Media groups appeal ruling over closed GOP meeting
HELENA, Mont. (AP) — Members of the Montana media are appealing a state judge's ruling in a lawsuit over whether Republican members of a legislative committee legally held a secret meeting before voting on bills involving abortion and transgender health care.
The media groups, including The Associated Press, argued the meeting of nine of 12 Republican lawmakers on the 19-member House Judiciary Committee should have been open to the public.
State Rep. Barry Usher of Billings, the committee chairman, said he intentionally limited the February meeting to nine Republicans so he could close it because the group did not include a majority of the members of the entire committee.
District Court Judge Mike Menahan agreed, ruling in July that he was unwilling to say that when most of the majority party's committee members meet, it constitutes a quorum whose discussions must be open to the public.
The media organizations, in an appeal filed with the Montana Supreme Court on Monday, argued that Menahan only ruled based on the definition of "meeting" in state law and did not address whether the closed meeting violated Montana's Constitutional right-to-know provision.
Montana's Constitution guarantees the public the right to observe the deliberations of public bodies or agencies of state government and its subdivisions, unless the demand of individual privacy outweighs the merits of disclosure.
The media groups pointed to a 2004 Montana Supreme Court ruling that found the then-commissioner of higher education's closed meetings with upper-level employees of the university system were subject to the state's open meeting laws, even if the committee didn't have a set number of members or take votes.
Usher said he supports the public's right to observe what its government is doing.
"Montana's Constitution and state law spell out what is and isn't a meeting that's open to the public," he said in a statement. "I was glad to see the District Court agree with the very clear fact that a fraction of a quorum is not a quorum and the members of my committee talking together followed Montana law. I'm hopeful the Montana Supreme Court will uphold that common sense ruling."

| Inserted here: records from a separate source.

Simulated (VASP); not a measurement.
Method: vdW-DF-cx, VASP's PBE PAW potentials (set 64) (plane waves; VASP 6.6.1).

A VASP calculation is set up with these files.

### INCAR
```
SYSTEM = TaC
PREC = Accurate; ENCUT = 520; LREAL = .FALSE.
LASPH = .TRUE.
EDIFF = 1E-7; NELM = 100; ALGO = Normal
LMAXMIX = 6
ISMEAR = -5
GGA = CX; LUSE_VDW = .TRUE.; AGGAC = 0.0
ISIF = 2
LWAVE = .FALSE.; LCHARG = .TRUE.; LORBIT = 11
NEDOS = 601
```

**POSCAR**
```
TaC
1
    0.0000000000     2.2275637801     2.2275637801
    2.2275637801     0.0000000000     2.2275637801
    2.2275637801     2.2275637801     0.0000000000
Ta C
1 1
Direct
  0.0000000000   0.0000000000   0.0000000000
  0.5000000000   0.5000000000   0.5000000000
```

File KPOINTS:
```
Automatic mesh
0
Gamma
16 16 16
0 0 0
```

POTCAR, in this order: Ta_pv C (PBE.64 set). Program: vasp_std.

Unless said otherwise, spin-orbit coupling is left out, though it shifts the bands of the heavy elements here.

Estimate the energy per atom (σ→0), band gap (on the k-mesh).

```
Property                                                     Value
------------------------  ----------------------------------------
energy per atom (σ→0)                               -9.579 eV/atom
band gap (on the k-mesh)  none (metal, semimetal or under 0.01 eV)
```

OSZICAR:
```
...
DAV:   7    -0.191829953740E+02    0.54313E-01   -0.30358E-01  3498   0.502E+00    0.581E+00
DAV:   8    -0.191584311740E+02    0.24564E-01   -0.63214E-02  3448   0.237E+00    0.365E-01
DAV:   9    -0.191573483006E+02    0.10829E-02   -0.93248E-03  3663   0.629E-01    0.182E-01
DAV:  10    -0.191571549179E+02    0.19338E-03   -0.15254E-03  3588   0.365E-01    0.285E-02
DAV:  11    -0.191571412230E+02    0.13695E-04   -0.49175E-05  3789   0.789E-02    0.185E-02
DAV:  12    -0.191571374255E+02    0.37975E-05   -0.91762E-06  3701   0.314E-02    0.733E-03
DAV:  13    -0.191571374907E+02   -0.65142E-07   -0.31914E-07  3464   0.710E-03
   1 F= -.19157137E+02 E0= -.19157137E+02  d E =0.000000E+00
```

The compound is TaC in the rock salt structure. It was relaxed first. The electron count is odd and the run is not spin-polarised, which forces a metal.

The Montana Attorney General's Office is defending Usher in the lawsuit.
In addition to The Associated Press, the lawsuit was filed on behalf of all five Montana newspapers owned by Lee Enterprises as well as the Montana State News Bureau; the Bozeman Daily Chronicle; the Montana Free Press; the Daily Inter Lake and other papers owned by Hagadone Media Montana; the Montana Broadcasters Association; and the Montana Newspaper Association.